Repeal of the Eighth ‘will constitute consent’ for liberal abortion regime

Save the 8th claims most voters unaware of Yes vote’s implications

Repealing the Eighth Amendment to the Constitution will constitute consent for Ireland to have a "liberal abortion regime", the Save the 8th campaign has said.

Speaking on The Irish Times's Inside Politics podcast, the campaign's communications director, John McGuirk, said many people were unaware of the implications of a vote for repeal. Most voters believed they were supporting legislation allowing for abortions in cases of rape, incest and fatal foetal abnormalities, not terminations of "healthy babies of healthy mothers up to 12 weeks and beyond", he claimed.
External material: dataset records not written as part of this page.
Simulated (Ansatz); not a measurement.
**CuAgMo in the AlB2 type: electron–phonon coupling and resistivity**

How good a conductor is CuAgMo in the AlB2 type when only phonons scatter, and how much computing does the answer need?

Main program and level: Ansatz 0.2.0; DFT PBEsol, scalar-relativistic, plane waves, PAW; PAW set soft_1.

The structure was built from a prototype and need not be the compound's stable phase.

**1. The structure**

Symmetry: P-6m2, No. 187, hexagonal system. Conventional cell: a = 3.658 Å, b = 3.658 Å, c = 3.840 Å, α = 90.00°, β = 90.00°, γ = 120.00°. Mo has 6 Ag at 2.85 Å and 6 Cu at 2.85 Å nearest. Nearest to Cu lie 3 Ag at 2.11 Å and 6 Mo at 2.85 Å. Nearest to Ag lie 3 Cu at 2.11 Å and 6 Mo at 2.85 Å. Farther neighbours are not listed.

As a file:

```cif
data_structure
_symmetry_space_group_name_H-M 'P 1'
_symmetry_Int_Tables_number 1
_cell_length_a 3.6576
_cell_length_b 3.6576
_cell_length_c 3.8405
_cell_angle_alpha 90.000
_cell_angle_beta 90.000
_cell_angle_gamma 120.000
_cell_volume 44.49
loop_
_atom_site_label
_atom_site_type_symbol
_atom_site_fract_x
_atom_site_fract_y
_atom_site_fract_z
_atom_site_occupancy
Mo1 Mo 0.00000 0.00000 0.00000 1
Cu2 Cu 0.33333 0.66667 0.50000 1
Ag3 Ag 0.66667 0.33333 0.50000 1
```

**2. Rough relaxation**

The Government has committed to legislating for access to terminations in the first three months of pregnancy. Abortions would otherwise be permissible only when a mother’s life or health were at risk, or in cases of fatal foetal abnormality.

Save the 8th claims this is similar to the regime in Britain, where terminations are allowed in the first 24 weeks of pregnancy with the approval of two doctors and beyond that if the mother’s life is at risk or the child would be born with a severe disability, among other reasons.


Asked if his campaign believed there were any circumstances that justified abortion, Mr McGuirk said he had no problems with the Protection of Life During Pregnancy Act, which allows for abortions when a mother’s life is at risk, including by suicide. He added that it is “early days yet” but he is “okay with the law as it currently stands”.

Members of the anti-abortion campaign had opposed the introduction of the Act in 2013 because of the suicide provision. Seventy seven abortions have been carried out since the law’s inception, including seven on the grounds of suicide.

“Appalling” abortion images

Save the 8th was questioned about the use of graphic images by anti-abortion organisations. Mr McGuirk said photographs of dismembered foetuses have been used by one particular organisation. “It is appalling, and I think they should stop doing it. They are not Irish; they have no connection with the Irish debate. They have come in from outside, the UK and the USA.

“They are not helping the cause they think they are helping. There is not a single person in any of the major campaigns that wouldn’t wish that they would stop doing what they’re doing and go back to their own country.”

The campaign has hired the UK-based data-analytics and political-campaigning company Kanto, which was used in the Brexit campaign to advocate a No vote. Mr McGuirk claimed it is using the group for internal matters and defining what works for its campaign, insisting it is not being used for "microtargeting" of voters.

Mr McGuirk said Save the 8th had raised €460,000, mostly from elderly donors who have given to anti-abortion causes for year. The average donation, he said, was between €80 and €90 and generally arrived by post.

Mr McGuirk claimed the Together for Yes campaign's fundraising launch last week, which raised €500,000 in a number of days, was a reaction to panic in the group. There was no way to verify who and where the money has come from , and a significant majority of donations would be found to be breach the law, he said.

Mr McGuirk was also asked about his online presence, including his provocative use of Twitter. He said relentless vitriol had been directed at anti-abortion campaigners and his actions boosted their morale, as they liked to see him fighting back.

“I am not an angel,” he said. “I do like to tweak the tail of my opponents. It is probably something I should do less of . . . The last thing I want [is for] the referendum campaign to be about me or anyone else.”

NOTE: An earlier version of this story reported that “an average of 77 abortions a year have been carried out since the law’s inception, including seven on the grounds of suicide”. This was incorrect , and the error was introduced during editing.